I arrived at The Sundial for lunch early on a sunny Tuesday afternoon. The restaurant is housed in a pretty building which turns out to be larger than I first thought. It’s set back, and down from the road; I must have driven past a fair few times over the years without fully realising it was there. The building itself dates back to at least 1893, exuding a warm air of rusticity, but has only been open to the public since 1941.
Upon my arrival, I was greeted by Mary and Vincent, Front of House and Head Chef respectively who have been owners since 2000. I was seated in the lounge area and presented with a small selection of canapés as I pondered my menu choice. There are two ‘standard’ menus – fine dining and à la carte, as well as a Sunday Roast menu and additional seasonal menus. I opted for the fine dining menu and set about reading through each of the delicious sounding choices.
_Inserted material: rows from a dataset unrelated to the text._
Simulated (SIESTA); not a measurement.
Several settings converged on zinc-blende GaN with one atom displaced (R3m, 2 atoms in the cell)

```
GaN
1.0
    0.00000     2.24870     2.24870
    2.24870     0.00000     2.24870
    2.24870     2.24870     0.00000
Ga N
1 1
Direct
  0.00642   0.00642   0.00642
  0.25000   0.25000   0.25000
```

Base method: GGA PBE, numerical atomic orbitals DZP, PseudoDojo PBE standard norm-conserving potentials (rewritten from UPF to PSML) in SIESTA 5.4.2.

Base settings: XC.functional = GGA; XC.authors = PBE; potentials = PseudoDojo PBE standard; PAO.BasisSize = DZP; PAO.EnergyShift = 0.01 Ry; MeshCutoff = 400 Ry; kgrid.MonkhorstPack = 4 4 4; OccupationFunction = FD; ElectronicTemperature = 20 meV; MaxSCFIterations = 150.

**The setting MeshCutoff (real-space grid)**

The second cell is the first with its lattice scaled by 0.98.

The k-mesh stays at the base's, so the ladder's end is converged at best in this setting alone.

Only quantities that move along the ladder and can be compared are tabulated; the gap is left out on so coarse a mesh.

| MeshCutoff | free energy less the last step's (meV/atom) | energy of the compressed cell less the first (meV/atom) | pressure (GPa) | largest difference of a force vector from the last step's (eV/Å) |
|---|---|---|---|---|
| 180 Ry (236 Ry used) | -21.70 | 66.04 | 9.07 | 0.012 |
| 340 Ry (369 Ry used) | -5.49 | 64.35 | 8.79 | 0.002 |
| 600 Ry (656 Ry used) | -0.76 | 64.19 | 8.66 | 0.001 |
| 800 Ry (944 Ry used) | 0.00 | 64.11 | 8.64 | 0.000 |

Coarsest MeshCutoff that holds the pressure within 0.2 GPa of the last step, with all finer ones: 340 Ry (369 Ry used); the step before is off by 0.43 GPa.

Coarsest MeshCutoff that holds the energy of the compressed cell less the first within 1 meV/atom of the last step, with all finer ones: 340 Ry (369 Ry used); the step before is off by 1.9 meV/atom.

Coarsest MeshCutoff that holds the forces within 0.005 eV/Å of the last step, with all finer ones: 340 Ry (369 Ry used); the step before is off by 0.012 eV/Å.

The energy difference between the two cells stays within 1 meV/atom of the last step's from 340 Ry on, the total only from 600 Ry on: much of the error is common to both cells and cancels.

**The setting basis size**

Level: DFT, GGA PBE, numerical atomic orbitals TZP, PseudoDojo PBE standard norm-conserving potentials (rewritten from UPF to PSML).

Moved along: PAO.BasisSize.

As a French restaurant, I was looking forward to perusing the wine menu – as you may well imagine, there was a selection of rather fine wine on offer. I went for one of the by-the-glass choices, a Brouilly, instead of attempting a whole bottle to myself, which was a thoroughly enjoyable, deep red wine.
I was soon shown to my table in the main restaurant, where I was taken aback by the wonderful views from the windows, expanding over the fields from the back of the restaurant. This is one of the gifts of living in or visiting this part of East Sussex. Once sat down, I noted that my chair was particularly comfortable which makes a welcome change to some places that I’ve visited in the past. This is not a place of on trend modern decor; the interior was unassuming and simple. Some may consider it a little dated but in fairness that isn’t really what this place is about. The setting, gentle background music and spacious yet cosy restaurant combine to create a fantastically relaxing atmosphere.
Once I’d had a chance to take it all in, I was presented with an amuse-bouche of asparagus panna cotta, salmon mousse, shrimp, baby asparagus spears and leek shoots. This was a cracking start! The different flavours and textures were a delight; it’s fair to say that my level of anticipation for what was to come had just risen.
Shortly after, my duck breast salad starter arrived. There’s no denying that this was a very tasty dish too, with the sweetness of the fig chutney balancing nicely with the vinaigrette, and the pear helping create a fresh, sweet lightness. I was also struck by how generously sized the dish was for a starter, and there was plenty of the duck breast to enjoy.
Another short while later, my roast quail main arrived. What a delight! There were a few ingredients present on the plate, but they all combined to create a wonderfully tasty, and colourful meal. The orange and Grand Marnier sauce that accompanied it lent a pleasant, sweet, citrus note, and the purple mashed potato was another highlight – aside from adding a nice hit of colour to the dish, it had great flavour and texture. Some may find this a little gimmicky, though I would say, why not use purple potatoes? It makes a nice change from the norm after all.
With my undeniable fondness of cheese, I thought I should try some of the French cheese selection as an additional course (when in a French restaurant and all that). There was a selection of around sixteen cheeses to choose from, but I tried the Epoisses, as that was a clear favourite. I was a little disappointed that the cheeses appeared to be relatively fresh out of the chiller so had not had enough of a chance to warm up properly. I had arrived right at the very beginning of service and do eat fairly quickly, however, so this can be forgiven.
By this time I was getting rather full thanks to the generous portions but it would have been remiss of me not to try one of the desserts. I opted for the ‘trio of desserts’, comprised of Toblerone mousse cake, passion fruit panna cotta, and pineapple and coconut ice cream. This was another good choice, the highlight for me being the mousse cake, which was lovely and light. I did find the sauce atop the panna cotta perhaps a tad overbearing but that’s really just knit-picking.
I think it’s obvious by this point that I enjoyed the food, evident from each of the empty plates that were cleared from my table, and I was left mightily impressed. Throughout my lunch, Mary was warm, attentive and helpful. If you’re looking for a high level of service then you will not be disappointed at the Sundial; it’s clear that Mary and Vincent are both highly experienced and accomplished at what they do.
While there may well be places that have a more on trend looking finish to their interior (which of course would not be as original as what’s there now), there are very few other places in East Sussex where you can find a dining experience such as this. Not that this is really what it’s about but I must say that £28 for a three-course, fine dining experience such as this represents pretty phenomenal value too. I wholeheartedly recommend The Sundial and urge you to try it, either with family, friends or to impress a client.